If last year’s complex college merger has saved the SF State $1 million, it is unclear where that money came from, or where it ended up.
To date, the University has not explicitly listed the administrative costs the merger eliminated. While the University Planning Advisory Council cited early on in the consolidation process that the elimination of two deans, two associate deans and two college development officers would total in $1 million in savings, that result has yet to come to fruition.
Comparing UPAC’s projection to reality, the merger has saved $266,016, 73 percent less than the baseline $1 million the advising council predicted.
Contrary to previous UPAC suggestions, no positions from the University Development Office were eliminated, according to Robert Nava, vice president of University Advancement. He said cutting staff and faculty was not part of the University agenda.

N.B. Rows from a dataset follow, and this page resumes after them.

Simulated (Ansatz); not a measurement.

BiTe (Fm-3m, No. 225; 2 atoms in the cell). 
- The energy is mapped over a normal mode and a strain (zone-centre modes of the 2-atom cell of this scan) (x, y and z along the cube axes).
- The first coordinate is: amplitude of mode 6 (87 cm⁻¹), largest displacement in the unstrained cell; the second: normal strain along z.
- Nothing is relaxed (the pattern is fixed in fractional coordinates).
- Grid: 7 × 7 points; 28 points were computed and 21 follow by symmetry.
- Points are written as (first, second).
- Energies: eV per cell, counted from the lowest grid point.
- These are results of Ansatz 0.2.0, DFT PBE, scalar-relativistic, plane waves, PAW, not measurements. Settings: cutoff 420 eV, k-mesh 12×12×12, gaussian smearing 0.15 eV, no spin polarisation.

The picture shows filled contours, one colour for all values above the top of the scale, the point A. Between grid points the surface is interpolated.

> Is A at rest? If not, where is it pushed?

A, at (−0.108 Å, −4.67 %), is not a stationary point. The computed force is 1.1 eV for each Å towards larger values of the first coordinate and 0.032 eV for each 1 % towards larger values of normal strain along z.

“Staff were not laid off; that was never in the final report,” said Nava, whose office oversees the development department. “Private money is raised by development officers. We rely on that department for outside fundraising.” According to the 2011-12 University budget, the office spent $36,328 less than the year before.
Though they now work as professors, former Creative Arts and Behavioral and Social Science college deans Kurt Daw and Joel Kassiola, respectively, are paid the same executive salaries they received as deans. Daw made $195,000 and Kassiola made $166,632 in both the 2010-11 and 2011-12 fiscal years, according to the SF State budget books.
While former CA Associate Dean Ronald Caltabiano left SF State, and former BSS associate dean Sacha Bunge is not currently compensated as Dean of Faculty Affairs, the Liberal and Creative Arts College hired former theater chair Todd Roehrman as an additional associate dean this spring. At an average wage of about $115,000, the merger essentially cut the cost of one associate dean.
“The money saved was very small, possibly a couple of secretaries,” said Steve Kovacs, a theater professor at SF State. “The college merger made absolutely no difference.”
While the merger’s savings are less visible, its organizational consequences are more obvious.
Liberal and Creative Arts College Dean Paul Sherwin presides over 10 more departments post-merger, but makes the same $177,684 he did as dean of the former seven-department College of Humanities. Additionally, Sherwin earns $17,316 less than Daw did as former dean of just six departments, although Daw now serves as a theater professor.
Although Deputy Chief of Staff Shawn Whalen asserted the total savings from UPAC recommendations “easily surpasses $1 million,” he said the council was only in charge of engineering budget solutions, not putting those plans into action.
“I can’t speak to what happened. UPAC hasn’t met since the middle of last year,” said Whalen, who served as the former chair of UPAC. “The concept was to remove administrative salaries and spend that on teaching students and faculty.” He said the provost’s office was responsible for the merger’s implementation.
Both the provost’s office and the budget office were not available for comment.
Though SF State chose the six-structure merger as a solution to the budget crisis, there were other options to consider. Most notably, an independent auditor recommended in 2011 that the University expend the school’s nearly $100 million in reserves before downsizing faculty or even administration.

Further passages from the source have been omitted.